So this is not really news at all. The three main topic pointed out by USA Today don't really give us any information we don't already have, or could figure out with the simplest knowledge of history.

That, of course, hasn't stopped others from trying to prove that, when things don't go precisely as planned, those plans were just trash talk to get the gullible citizenry on-board. The implication being that this never happens with plans laid by Democrats. Admitting that fighting terrorism is a new kind of war and that we may need radical changes in how we prosecute this war vs. those in the past is being portrayed by Bush-haters as a sign of stupidity or weakness, instead of what it really is; a bold, paradigm-shifting solution to a different kind of threat. Again, the implication is that a Democrat would have done the same ol' things in the same ol' ways because "we've always done it that way before". Is this the "progressive" thinking that liberals so highly tout?

Rumsfeld's memo shows he is a realist and a visionary. That's the kind of person we need in charge of our post-9/11 military.

UPDATE: A thanks to Mr. Preston at Junkyard Blog for linking to this entry from his in-depth commentary on the subject.

Monday, October 20, 2003

Playing a little catch-up here, due to being on the road last week.

  • Federal Takeover Dept.: This article should make you feel safer. I know I felt so much better while flying last week that box cutters and chemicals can still be smuggled onto airplanes. I would really like to see a study done on how much (if any) safer we are, now that airport security workers get their paychecks on federal paper stock instead of from private companies. It would have to be in an apples-to-apples way; whatever kind of tests they used to do.
    UPDATE: Apparently, the items had been smuggled on-board 5 weeks earlier.
  • Truth in Labeling Dept.: The Congressional Black Caucus needs a name change--perhaps the Congressional Liberal Black Caucus--because it's clear they aren't concerned about all blacks in general. Here's a story that points this out. "The black Democrats said [nominee Janice] Brown's conservative credentials make her unfit for the D.C. judgeship. " Democrats continue to insist on conditions to judgeship that they'd be suing over if the shoe was on the other foot.
  • "World Ends, Minorities Hit Hardest" Journalism Dept.: Sarah at the blog "Trying to Grok" is a military wife, and lends her perspective to the daily life of a military family, especially relating to Iraq. She had a post recently (and has had further follow-ups) showing how a mainstream news source like the Washington Post can take a perfectly balanced article (in this instance, a case study of both the good and bad from Iraq in "Stars and Stripes") and turn it into what amounts to another declaration of "Iraq is a quagmire!" Bias is busting out all over.
  • Repackaging Dept.: Moderate Democrats (for liberal readers, that should be "reactionary, right-wing traitors") are suggesting that the party rethink its position on gun control. Now, I would rather they rethink it on constitutional grounds instead of simply being concerned about "alienating them[selves] from mainstream voters" (i.e. change what we say we're for, so they'll like us). And I'd rather it not be a simple change of terminology from "gun control" to "gun safety" (i.e. a thorn, by any other name, still hurts you). But still, it looks like there could be some movement in the right direction. We can only hope. And vote.

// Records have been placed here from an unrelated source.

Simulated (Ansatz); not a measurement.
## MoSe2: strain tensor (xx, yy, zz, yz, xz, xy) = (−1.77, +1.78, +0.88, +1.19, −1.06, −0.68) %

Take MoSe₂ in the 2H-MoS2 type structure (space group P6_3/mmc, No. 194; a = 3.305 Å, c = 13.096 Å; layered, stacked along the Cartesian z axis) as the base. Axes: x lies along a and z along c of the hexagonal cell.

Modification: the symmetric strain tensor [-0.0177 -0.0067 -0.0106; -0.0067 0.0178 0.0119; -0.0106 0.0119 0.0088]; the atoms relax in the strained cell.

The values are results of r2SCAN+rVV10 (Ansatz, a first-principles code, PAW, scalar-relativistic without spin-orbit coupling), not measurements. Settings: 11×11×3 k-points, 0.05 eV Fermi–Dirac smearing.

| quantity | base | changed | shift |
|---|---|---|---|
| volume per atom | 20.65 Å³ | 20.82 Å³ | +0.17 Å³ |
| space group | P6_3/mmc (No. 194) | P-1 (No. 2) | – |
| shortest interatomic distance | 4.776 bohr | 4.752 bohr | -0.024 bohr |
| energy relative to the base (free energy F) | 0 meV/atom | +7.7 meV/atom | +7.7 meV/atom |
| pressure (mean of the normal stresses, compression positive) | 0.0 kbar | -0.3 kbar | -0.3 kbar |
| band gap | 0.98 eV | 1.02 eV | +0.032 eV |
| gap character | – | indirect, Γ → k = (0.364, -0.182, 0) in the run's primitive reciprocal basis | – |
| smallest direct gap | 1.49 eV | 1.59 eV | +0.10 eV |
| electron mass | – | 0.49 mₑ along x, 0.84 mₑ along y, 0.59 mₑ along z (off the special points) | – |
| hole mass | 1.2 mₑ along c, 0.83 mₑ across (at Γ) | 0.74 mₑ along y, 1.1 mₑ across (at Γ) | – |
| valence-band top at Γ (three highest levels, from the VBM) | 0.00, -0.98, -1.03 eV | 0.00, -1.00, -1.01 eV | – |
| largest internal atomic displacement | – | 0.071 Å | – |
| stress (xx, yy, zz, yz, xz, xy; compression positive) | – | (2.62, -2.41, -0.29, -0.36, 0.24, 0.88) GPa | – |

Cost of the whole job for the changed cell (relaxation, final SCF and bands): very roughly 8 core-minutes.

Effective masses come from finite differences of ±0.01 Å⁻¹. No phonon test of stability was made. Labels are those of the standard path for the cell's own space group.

Thursday, October 16, 2003

Another content-free U.N. resolution passed unanimously today.
The U.N. Security Council Thursday unanimously adopted a U.S.-sponsored resolution that calls for the establishment of a U.S.-led multinational force and appeals to U.N. members to provide troops and money to help support the struggling U.S. occupation of Iraq.

So what does this mean in concrete terms? When the resolution said that members would provide troops and money, what does that actually mean?
But France, Russia, Germany and Pakistan said after the vote that they would not make any new military or financial contributions to support the resolution.

So just like resolution 1441, which threatened violence while most of the Security Council members didn't have the will to follow through, we now have another resolution not worth the paper it's written on.

How nice; we got a raised hand by some rather rich countries (at least in the case of France and Germany), but nothing else. Thanks for nuthin', fellas. Why in the world do people put any stock in this useless organization?

Monday, October 13, 2003

Two clips from the same news story.

Clip #1: Democrat Joe promising to ensure that upper-income Americans pay more taxes than they did before President Bush's record-breaking tax cuts.

Clip #2: "That's class warfare...."

Question: Who gave the quote in clip #2? Karl Rove? Bill O'Reilly? Some Republican deriding Lieberman's proposal as yet another "soak the rich" scheme?

Nope. Joe Lieberman said it, interestingly enough. But, in spite of the fact that his own proposal feeds on that very class warfare, he doesn't call it that. Instead, he decries the idea of giving you back some of your own hard-earned money "class warfare". Talk about your double-speak! Lieberman calls tax refunds "class warfare", and then turns around and promises the middle class that he's gonna get those rich folks.

It's just the same, tired rhetoric from another Democrat. The headline for this AP story is, "Lieberman Proposes Tax Boost for Wealthy". This is news? You could replace "Lieberman" with virtually every Democrat politician in Washington, D.C. and it would be true.

The article says that Joe is "hoping to jump-start his presidential campaign" with this allegedly "fresh attack on White House policy". It's about as stale as you can get, and the folks who will be energized by it are those who have declared war on those who make more money than they do. The same policies appealing to the same envious contingent. >yawn<

Sunday, October 12, 2003

I'm out of town on business this week, so blogging may be light.

It's interesting that one of the first changes for the better that comes from the election of Arnold Schwarzenegger happens Germany. Almost ironic.
"The more confused we are by what they [German politicians] say, the greater our longing for a man or woman with simple words," wrote Bild newspaper columnist Franz Josef Wagner. "The only problem is that it's the wrong ones who usually master simple language."
"Germany urgently needs something Schwarzenegger-like: a can-do spirit, unconventional thinking, courage, strength and vision. We're facing the worst crisis since the war," he wrote.

Friday, October 10, 2003

The sabotaging of the Schwarzenegger governorship has begun.
Aides to Sen. John Vasconcellos confirmed the liberal San Jose Democrat called Republican Governor-elect Arnold Schwarzenegger "a boob," said voters "made a mistake," and announced that when the Legislature reconvenes in January, "I'm not sure I'll go back."

Other liberal legislators, from the Bay Area and elsewhere, apparently are thinking about skipping Schwarzenegger's January State of the State address -- his blueprint for working with the Legislature to tackle California's deficit and other woes -- because they believe he will have nothing to tell them.

How open-minded of them.
But even while saying they would try to work with Schwarzenegger, liberals among the Democrats who dominate the Legislature wound up talking about potential deadlocks with the moderate Republican.

"It depends on what the hell he wants to do," Senate Majority Leader John Burton, D-San Francisco, said during a Capitol news conference.

"If he wants to take money away from aged, blind and disabled, or if he wants to take money away from poor women and children, I don't think so," Burton said. "Not while I'm around."

Translation: "If he doesn't tow the Democrat line, we'll obstruct him at every turn."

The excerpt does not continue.